At first, re-envisioning my instruction sessions was a bit overwhelming – although I am still a newbie library instructor, I spent a great amount of time last semester crafting lessons and developing my own teaching style. I can only image how daunting this may seem to more experienced instructors who have honed their own lessons and style over several years of teaching!

Although I’ve used different lesson planning methods during graduate school classes and in my first semester of teaching, (e.g., Backward Design and Madeline Hunter’s model), I had trouble using these methods to plan my flip. Pretty soon, I found myself falling back to the “5 W’s” -  Who, What, When, and Why - to organize my thoughts. My considerations for each question are below.

Photo: By Ted Hood (Courtesy of State Library of New South Wales)

WHO: Who are the students in my flipped class? Who is the professor? Which class will lead to the most successful flipped experience?

If considering only learning outcomes and session materials, nearly any of my instruction sessions could be flipped. However, since the professor for my assigned freshman seminar class is equally interested  in trying out new instruction techniques, I decided his class would be a good match for the trial flipped sessions. Due to his support and investment in the process, I feel confident he will actually distribute pre-class materials to students and will motivate students to complete the assigned pre-class work. (As an added bonus, I also have three, 75-minute instruction sessions with this class, which leaves a cushion to “catch-up” if for some reason the entire flipped experience falls apart.)

WHAT: What are the student learning outcomes? What will students learn through pre-class materials? What activities will students complete during class to cement learning?

Answering these questions has been the most difficult part of planning my flipped classroom. During my “regular” classes, I already try to involve students with hands-on, active learning experiences whenever possible. The challenge with the “flip” has been to make those activities more complex, pushing students to deeper levels of learning, as well as to identify what types of pre-class background students need to successfully complete those activities. Our residency librarian presented this as “What are the basics students should come to class knowing? What are the complexities that in-class sessions will address?”

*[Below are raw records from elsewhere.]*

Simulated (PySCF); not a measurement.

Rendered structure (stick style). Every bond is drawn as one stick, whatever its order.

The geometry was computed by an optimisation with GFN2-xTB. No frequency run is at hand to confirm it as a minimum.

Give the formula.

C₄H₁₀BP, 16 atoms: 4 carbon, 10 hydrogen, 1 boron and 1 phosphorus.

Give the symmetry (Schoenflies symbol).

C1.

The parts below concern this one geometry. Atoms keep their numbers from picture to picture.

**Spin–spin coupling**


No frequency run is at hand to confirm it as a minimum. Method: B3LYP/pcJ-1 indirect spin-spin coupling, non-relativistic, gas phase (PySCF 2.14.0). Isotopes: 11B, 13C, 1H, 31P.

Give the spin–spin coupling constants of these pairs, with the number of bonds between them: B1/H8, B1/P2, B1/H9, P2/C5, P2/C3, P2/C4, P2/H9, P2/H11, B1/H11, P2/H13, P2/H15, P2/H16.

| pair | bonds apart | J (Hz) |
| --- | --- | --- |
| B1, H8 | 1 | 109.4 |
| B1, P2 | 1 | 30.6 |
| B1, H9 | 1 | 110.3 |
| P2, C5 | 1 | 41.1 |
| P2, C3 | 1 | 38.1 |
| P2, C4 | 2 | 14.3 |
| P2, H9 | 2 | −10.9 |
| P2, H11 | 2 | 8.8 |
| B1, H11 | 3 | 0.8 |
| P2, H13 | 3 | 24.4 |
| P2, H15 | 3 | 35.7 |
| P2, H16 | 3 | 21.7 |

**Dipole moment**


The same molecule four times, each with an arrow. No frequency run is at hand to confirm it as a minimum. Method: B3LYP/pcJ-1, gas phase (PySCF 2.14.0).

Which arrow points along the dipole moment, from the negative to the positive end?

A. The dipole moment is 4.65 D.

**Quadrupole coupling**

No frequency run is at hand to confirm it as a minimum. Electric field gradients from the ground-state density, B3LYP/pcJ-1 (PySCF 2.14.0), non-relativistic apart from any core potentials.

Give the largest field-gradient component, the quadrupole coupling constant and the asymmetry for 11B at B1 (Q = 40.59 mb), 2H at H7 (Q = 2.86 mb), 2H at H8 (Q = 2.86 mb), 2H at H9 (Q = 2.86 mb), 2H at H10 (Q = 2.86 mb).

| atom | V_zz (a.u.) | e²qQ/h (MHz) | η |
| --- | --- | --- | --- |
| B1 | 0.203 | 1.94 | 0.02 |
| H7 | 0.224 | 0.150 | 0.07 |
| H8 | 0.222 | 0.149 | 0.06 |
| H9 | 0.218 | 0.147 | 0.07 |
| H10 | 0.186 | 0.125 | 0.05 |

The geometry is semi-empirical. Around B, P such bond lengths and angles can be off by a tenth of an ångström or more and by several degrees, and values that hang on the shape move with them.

Like many of the librarians in our “flipping” group, I am using the library’s existing collection of online tutorials as the basis of my flipped materials. I decided to give students 2-3 short videos to watch before class to cover  basic skills, like the “click-by-click” mechanics of searching a database and the beginnings of constructing a search. Then, in-class activities will challenge them to apply those skills to their group research project at increasingly challenging levels.

WHERE: How will flipped materials be organized and delivered to students?

I’m already a big fan of using Google Forms to collect student feedback at the end of instruction sessions. Since I wanted to pair the pre-class videos with a measure of how many students completed the activities and how well they understood the material, Google Forms once again turned out to be an easy solution. For each flipped session, I created a Google form with links to videos along with quiz questions, and the course professor will distribute the form to students before our session.

WHEN: When should students complete pre-class activities?

The week before our in-class session, students will have access to the pre-class materials. Any earlier and I worry the connection between pre-class videos and in-class activities would be lost. This decision was fairly easy to nail down, and getting the date on my calendar is a good reminder finish materials with enough time to review the plan with the professor, distribute to students, etc.

WHY: Why is “flipping” an method I want to try for library instruction?

Although “flipping” is one way I’m fulfilling my goal to explore new instructional techniques, the deeper I dig into planning, the more I think it’s a model that can be useful in library instruction. Most of the librarians I work with or have observed are already moving away from lectures and database demonstrations. But it’s hard to jump into more complex applications and exploratory activities during a traditional 50 or 60 minute class if students don’t have a basic foundation on which to build advanced skills. Off-loading the procedural instructions, like how to navigate the library’s website or basic catalog searching, to pre-class activities can free up in-class time for librarians to help students work through more complex activities.

My flipped experiment is also allowing me to carve out a chunk of in-class time to address additional material, including brainstorming and concept mapping. Last semester, I noticed students in the seminar struggling to craft a manageable research question, which later affected their ability to construct effective searches and to evaluate information for it’s relevancy to their topic. This semester, since I’m providing some of the procedural instruction outside of class, I can accommodate more hands-on experiences into the class and set students up for better guided learning.

Ready, Set, Go!

The first round of pre-class materials is going out to students this week, and our first in-class session is next week! I am excited for student responses to the pre-class material to start coming in and to dive into the full flipped experience. I’m planning to report back in March with my thoughts about how the flip unfolds!

Do you have experience with the flipped classroom? What considerations do you think are vital when planning “the flip?”

Research Librarianship in Crisis: Mediate When, Where, and How?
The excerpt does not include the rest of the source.